(1.) This is an appeal from the judgment of Mr. Justice Varadachariar in Second Appeal No. 338 of 1931. The facts have been clearly set out in the judgments of the lower Courts and in the judgment of our learned brother and need not be repeated. Mr. Ch. Raghava Rao for the appellants who were the plaintiffs in the suit has contended again before us that the surrender by Sitamma in favour of her daughter's son now deceased who was the husband of the first defendant was invalid. This is put upon two grounds. In the first place, it is said that the surrender was only partial because the deed of surrender executed by Sitamma, Ex. 1, did not contain Survey No. 345, an item of land got in exchange by Gangaraju himself before he died. Ex. 1 contains Survey No. 260/3-A which was the survey number given up by Gangaraju when he obtained Survey No. 345 in exchange. Since one item of the estate of the husband was not surrendered by the widow, it is contended that the surrender as a whole was invalid. The other ground is that admittedly, the widow Sitamma had made alienations by way of sale of other portions of the estate of her husband which came to her after his death and that she thereby became incompetent to make any surrender in favour of the nearest reversioner. Our learned brother, Varadachariar, J., found against the appellants contention and hence this Letters Patent Appeal preferred with the leave of the learned Judge.

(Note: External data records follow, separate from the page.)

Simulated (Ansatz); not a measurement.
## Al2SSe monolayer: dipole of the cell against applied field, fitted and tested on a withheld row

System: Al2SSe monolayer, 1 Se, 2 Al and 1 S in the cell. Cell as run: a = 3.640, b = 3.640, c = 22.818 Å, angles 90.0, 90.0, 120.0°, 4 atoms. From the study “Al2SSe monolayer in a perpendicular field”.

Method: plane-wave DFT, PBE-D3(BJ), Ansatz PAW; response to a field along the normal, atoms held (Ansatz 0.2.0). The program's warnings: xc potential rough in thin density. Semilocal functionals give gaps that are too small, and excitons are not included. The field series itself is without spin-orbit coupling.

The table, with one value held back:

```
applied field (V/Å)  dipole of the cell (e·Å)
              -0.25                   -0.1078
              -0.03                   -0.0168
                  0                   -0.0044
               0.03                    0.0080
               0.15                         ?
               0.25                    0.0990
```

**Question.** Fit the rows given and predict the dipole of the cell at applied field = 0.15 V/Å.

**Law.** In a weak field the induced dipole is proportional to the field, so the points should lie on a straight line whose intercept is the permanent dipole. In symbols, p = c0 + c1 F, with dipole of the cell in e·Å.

(2.) With regard to Survey No. 345, our learned brother made a slight slip when he stated that both the lower Courts had accepted the reason given on behalf of the defendants for including in the surrender deed Survey No. 260/3-A instead of Survey No. 345. The learned District Judge said that the explanation given on behalf of the defendants might be true or might not. He did not expressly accept the explanation. We agree however with Mr. Lakshmanna for the respondents that this slight mistake in the judgment of our learned brother is not a matter of any importance. Ex. 1 shows that the widow Sitamma meant to surrender in favour of her daughter's son the whole of her husband's estate remaining in her control. There is evidence that Survey No. 345 also was handed over to her daughter's son and that he remained in enjoyment of it thereafter. We see no reason to suppose that this transfer of possession to Sitammal's daughter's son was not made in pursuance of the widow's intention to surrender her husband's estate. This is a point of fact, and since we think that it is clear beyond the possibility of any doubt, we cannot accept the suggestion made on behalf of the appellants that this question should be remanded to the lower appellate Court for a finding.
(3.) With regard to the other contention that the widow became incompetent to make a surrender because she had already alienated certain portions of the estate of her husband in her hands, we cannot accept it. Our learned brother has dealt very fully with the matter and we agree with his reasoning-and with his conclusion. The only case which tends to support the position taken by Mr. Raghava Rao in this appeal is that of Vijiaraghavachariar v. Ramanujachariar In that decision, Phillips and Odgers, JJ., referred to the decision of the Privy Council in Rangaswami Goundan V/s. Nachiappa Goundan (1918) 36 M.L.J. 493 : L.R. 46 I.A. 72 : I.L.R. 42 Mad. 523 (P.C.) and proceeded to apply the principle. They said: To apply this principle it is clear that when the widow purported to surrender her estate she did not and could not surrender the whole of her husband's estate so as to efface herself entirely. The previous alienations were her own act and she could not get rid of them. To that extent she was unable to surrender the whole of the estate and therefore the surrender which she purported to make is invalid.